How should the firmware respond to a heater fault?
-
I'm coming close to finalising firmware 1.20 and one of the items that needs to be sorted is how to respond to a heater fault. Here is a possible sequence of responses to a heater fault that occurs when a print from SD card is in progress:
1. Turn off the faulting heater.
2. Execute pause.g to move the head away from the print. This will create a resurrect.g file.
3. Turn off all extruder heaters, leaving the bed and chamber heaters running (except for the heater that faulted) to maximise the chance of being able to restart the print.
4. Pop up a message telling the user what happened. If logging is enabled, log the event.
5. Wait for a configurable timeout period (which could be zero) to allow the user to clear the heater fault and resume the print.
6. If the timeout expires, turn all heaters and motors off, also try to turn off power using M81.
Would this satisfy all the common use cases? Any other suggestions?
-
I like step 2, had a heater fault myself due to a loose connector and didn't like the nozzle being left in the print.
If a panel due was connected or PC was on could you also play an audible alarm noise?
-
I'm a little confused, are there two timeouts being considered here? There is a time out that has to be exceeded for the fault to be raised at the moment on 1.19.2, then an additional timeout to raise step six?
Step 6 is a real positive step towards minimising the risk for a thermal runaway and reducing the need to permanently babysit the machine. A 10hr+ build is I assume not unusual and many wouldn't get through that without needing a #2!
-
I think that covers a very sensible sequence which allows for maximum recoverability without compromising safety in any major way.
-
This sounds great. All the safety and flexibility to continue.
-
Sounds good, as long as we can disable the (eventual) bed heater timeout if we don't want it.
-
Was this implemented? I want to be able to shut down the heaters using M81 on heater fault but can't find the gcode to set this up?
-
Continued my a dig around and thought to check the 1.20 release notes on the following link.
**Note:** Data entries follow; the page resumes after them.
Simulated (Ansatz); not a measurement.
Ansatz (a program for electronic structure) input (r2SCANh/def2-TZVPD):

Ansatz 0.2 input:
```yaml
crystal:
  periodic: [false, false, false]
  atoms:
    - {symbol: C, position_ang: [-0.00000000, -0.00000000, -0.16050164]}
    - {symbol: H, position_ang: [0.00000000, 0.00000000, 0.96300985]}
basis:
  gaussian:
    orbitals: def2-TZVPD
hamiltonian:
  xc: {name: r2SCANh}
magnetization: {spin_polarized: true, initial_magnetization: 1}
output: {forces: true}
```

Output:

https://github.com/dc42/RepRapFirmware/blob/dev/WHATS_NEW.md
This has the comment:
"When a heater fault occurs, the print is now paused and all heaters are turned off except bed and chamber heaters. After a timeout period, the print is cancelled, all remaining heaters are turned off, and the firmware attempts to turn the power off as if M81 had been received."
I am guessing this timeout value is the timeout mentioned to cancel a print:
"Heater fault timeout to cancelling print is now configurable (M570 S parameter, in minutes)"
Why does the gcode reference refer to the M570 as the time in seconds the heater has to reach a set temperature before a fault was raised in seconds? From the release notes I was expecting M570 to be time in minutes after a fault before a build is cancelled and M81 called?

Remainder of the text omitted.